Building a wooden ramp overview
Ramp prices depend on the overall length, the number of landings, the materials (wood or aluminum), and whether you build it yourself or hire a contractor. You can build one yourself for a materials price of about $35 per lin. ft., or hire a ramp contractor to build it for you in a day or two for about $100 per lin. ft.
Prefabricated wheelchair ramp kits with aluminum sections cost about $100 per lin. ft., and you can assemble the sections yourself. But they take a while to order and ship. Or you can hire a company to design and install an aluminum access ramp for about $150 per lin. ft. You can get ramp design advice, contractor referrals, help from community volunteers and even financial assistance from more than 350 nonprofit organizations nationwide. Just search online for ‘ramp project (your state)’ to find them for your location.
We’ve seen some pretty scary DIY ramps, so we contacted the experts at the Metropolitan Center for Independent Living, publishers of the booklet ‘How to Build Ramps for Home Accessibility’ (get the booklet and DVD). They referred us to Warren Moe Construction, a ramp contractor in Minneapolis. Warren walked us through the basics of building a wood ramp and let us know the most common DIY ramp-building mistakes as well as handicap ramp code. With basic carpentry skills and a miter saw, router, drill, level and framing nailer, you can build your own ramp. Here’s the process.

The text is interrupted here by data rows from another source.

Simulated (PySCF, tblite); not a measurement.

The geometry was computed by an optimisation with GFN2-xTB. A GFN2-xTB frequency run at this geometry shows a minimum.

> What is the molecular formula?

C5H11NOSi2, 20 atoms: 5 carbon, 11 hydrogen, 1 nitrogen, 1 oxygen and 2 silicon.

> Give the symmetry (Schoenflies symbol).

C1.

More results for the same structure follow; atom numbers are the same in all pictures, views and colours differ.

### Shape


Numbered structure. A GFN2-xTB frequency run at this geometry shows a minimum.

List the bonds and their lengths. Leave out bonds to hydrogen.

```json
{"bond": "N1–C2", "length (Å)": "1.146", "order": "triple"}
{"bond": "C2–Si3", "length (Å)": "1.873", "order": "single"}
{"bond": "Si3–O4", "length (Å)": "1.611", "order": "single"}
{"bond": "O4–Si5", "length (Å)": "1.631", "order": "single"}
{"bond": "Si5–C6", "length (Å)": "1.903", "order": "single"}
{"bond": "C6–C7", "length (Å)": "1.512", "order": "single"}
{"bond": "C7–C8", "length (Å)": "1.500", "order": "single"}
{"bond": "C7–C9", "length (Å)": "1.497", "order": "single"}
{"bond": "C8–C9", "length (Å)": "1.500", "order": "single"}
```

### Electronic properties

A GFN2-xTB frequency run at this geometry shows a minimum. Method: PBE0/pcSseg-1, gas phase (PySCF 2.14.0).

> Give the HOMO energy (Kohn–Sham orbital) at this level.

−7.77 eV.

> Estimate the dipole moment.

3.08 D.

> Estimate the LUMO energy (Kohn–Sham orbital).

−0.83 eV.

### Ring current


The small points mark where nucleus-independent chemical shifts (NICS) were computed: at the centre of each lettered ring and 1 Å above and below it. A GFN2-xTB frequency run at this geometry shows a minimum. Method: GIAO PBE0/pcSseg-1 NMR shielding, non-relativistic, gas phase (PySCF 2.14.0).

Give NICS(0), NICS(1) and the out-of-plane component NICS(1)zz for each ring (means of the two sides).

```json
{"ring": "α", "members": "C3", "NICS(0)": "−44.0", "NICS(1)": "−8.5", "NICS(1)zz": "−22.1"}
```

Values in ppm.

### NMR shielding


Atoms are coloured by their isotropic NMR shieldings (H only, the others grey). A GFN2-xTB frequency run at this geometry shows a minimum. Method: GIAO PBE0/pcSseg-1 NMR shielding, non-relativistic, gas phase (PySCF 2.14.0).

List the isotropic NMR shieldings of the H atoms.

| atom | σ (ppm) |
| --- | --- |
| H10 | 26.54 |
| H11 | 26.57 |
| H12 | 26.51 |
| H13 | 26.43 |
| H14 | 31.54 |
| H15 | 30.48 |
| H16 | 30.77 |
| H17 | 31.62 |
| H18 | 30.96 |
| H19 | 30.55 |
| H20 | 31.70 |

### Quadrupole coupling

Measure and design your handicap accessible ramp
Start by measuring the distance from the threshold to the ground at the Installing a handicap ramp most accessible exterior door. Then determine the preliminary access ramp length. A gentle 1:20 slope (1 in. of rise requires 20 in. of run length) is best for ease of use but requires a longer, more expensive ramp. If your yard isn’t large enough to accommodate that length, add switchbacks and landings or build a ramp with a slightly steeper grade (the steepest ramp slope allowed is 1:12). Follow ramp-building guidelines and handicap ramp code and adjust the ramp length and slope to account for grade changes in your yard.
Figure A: Wooden ramp landings for turns
Figure B: Landings for switchbacks
Get approvals and permits
Most building codes require a permit and inspection if the wooden ramp is 30 in. or more above the ground. In addition, some locations require frost-proof footings for permanently installed ramps, while others allow you to set the ramp on treated plywood pads if it’s for temporary use. Plus, many homeowner associations require design and material preapproval before you can start the project. Check all those requirements and get all your approvals and permits well before any trips to the lumberyard.
Build the wooden ramp in modules
Building the ramp in place with long spans is a common DIY mistake. Long spans are harder to adjust and impossible to reconfigure if the original design proves unworkable. Instead, build individual modules and bolt them together at the vertical supports. Later on, you can disassemble and sell the modules to recoup your investment when the ramp is no longer needed.
Figure C: Ramp width and height
Mind the gap
The two most important areas on a ramp are where the upper landing butts up to the door threshold and where the ramp transitions to the ground. The upper landing must be level or within 3/8 in. of the threshold. A larger gap will abruptly stop the wheelchair’s front wheels.
Calculate slope and end point for your access ramp
Use the slope formula to calculate the ramp’s end point. For a residential wheelchair ramp slope, multiply the distance from the threshold to the ground by the preferred slope. That’ll give you the ending point from the house (not the actual ramp length), if the ramp is built in a straight line. To determine the actual ramp length to calculate a bill of materials, find the square root of the sum of the rise height squared and the distance from the house squared. Then add the lengths of the landings.
The important dimensions for a wooden ramp: Handicap ramp specs
Door landings should be large enough (at least 58 x 60 in.) to allow a wheelchair occupant to open the door and back up without rolling onto the sloped area. Allow extra elbow room (12 to 24 in.) on the handle side for out-swing doors. A 58 x 60-in. landing is adequate for 90-degree turns (Figure A), but must be 58 x 96 in. (Figure B) for 180-degree switchback turns. If the ramp includes long stretches, include an intermediate level landing as a rest area.
Making the ramp too narrow is also a common DIY mistake. The ramp must have at least 36-in. side-to-side clear space and a maximum 36-in. spacing from the ramp floor to the top of the handrails (Figure C).
Before you proceed, draw a detailed sketch of your ramp, showing ramp width, landing size and site location.
Local codes trump our advice
Local building authorities have the final word on all designs and specifications. Don’t wait until your ramp is built to discover that it doesn’t meet your local codes. Get your plans reviewed by a local building inspector first so you don’t have to redo your hard work.